Mr Reid, a safety for the San Francisco 49ers, defended his and other players’ right to kneel on the field during the national anthem as a “respectful” protest movement in response to police brutality against people of colour.
“I have too often seen our efforts belittled with statements like ‘He should have listened to the officer,’ after watching an unarmed black person get shot, or ‘There is no such thing as white privilege’ and ‘Racism ended years ago.’ We know that racism and white privilege are both very much alive today,” he wrote in a New York Times op-ed.
"And it’s disheartening and infuriating that President Trump has referred to us with slurs but the neo-Nazis in Charlottesville, Va., as ‘very fine people’.
"His remarks are a clear attempt to deepen the rift that we’ve tried so hard to mend."
Mr Reid’s comments follow President Trump lambasting athletes on Twitter, tweeting more about the NFL over the last few days than any other subject.
The President said at an Alabama rally at the weekend that he would urge NFL chiefs to get any “son of a b**** off the field” who refused to stand and even called for a boycott of NFL games.
Mr Trump insisted his comments about their protests were “nothing to do with race”, rather they were to do with “respect for our Country, Flag and National Anthem”, as he wrote on Twitter.
He recently came under fire for saying there were “very fine people on both sides” of the Charlottesville protests in August, including a protest by a group of neo-Nazis and a counter protest, during which campaigner Heather Heyer was killed.
The NFL protest movement was sparked by Colin Kaepernick, a former quarterback for the San Francisco 49ers, who decided to sit down during the national anthem. Mr Reid joined him and they decided to kneel.
The move sparked furious controversy, and Mr Kaepernick was not hired for a 2017 contract.
His initial protest has led to a wider movement, including dozens of NFL players kneeling in London this week, with President Trump's latest comments arguably acting as a catalyst.
In the US, the Dallas Cowboys and the team’s owner locked arms and knelt on the ground. President Trump described the boos in the stadium as “great anger” from US citizens.
The protests have also spread to basketball and baseball, in the men’s and women’s teams.

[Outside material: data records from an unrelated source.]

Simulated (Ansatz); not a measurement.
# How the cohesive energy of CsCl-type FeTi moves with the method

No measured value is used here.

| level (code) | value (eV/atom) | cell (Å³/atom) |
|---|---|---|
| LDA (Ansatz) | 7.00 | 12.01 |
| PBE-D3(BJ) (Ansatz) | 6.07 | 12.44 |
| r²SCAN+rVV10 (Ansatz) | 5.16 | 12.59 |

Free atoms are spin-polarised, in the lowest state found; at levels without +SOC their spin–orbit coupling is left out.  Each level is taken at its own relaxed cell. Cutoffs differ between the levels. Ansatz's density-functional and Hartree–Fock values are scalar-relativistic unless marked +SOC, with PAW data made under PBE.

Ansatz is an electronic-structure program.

"Anybody who has a basic knowledge of football knows that his unemployment has nothing to do with his performance on the field," wrote Mr Reid in the New York Times.
"It’s a shame that the league has turned its back on a man who has done only good. I am aware that my involvement in this movement means that my career may face the same outcome as Colin’s. But to quote the Rev. Dr. Martin Luther King Jr., “A time comes when silence is betrayal.” And I choose not to betray those who are being oppressed."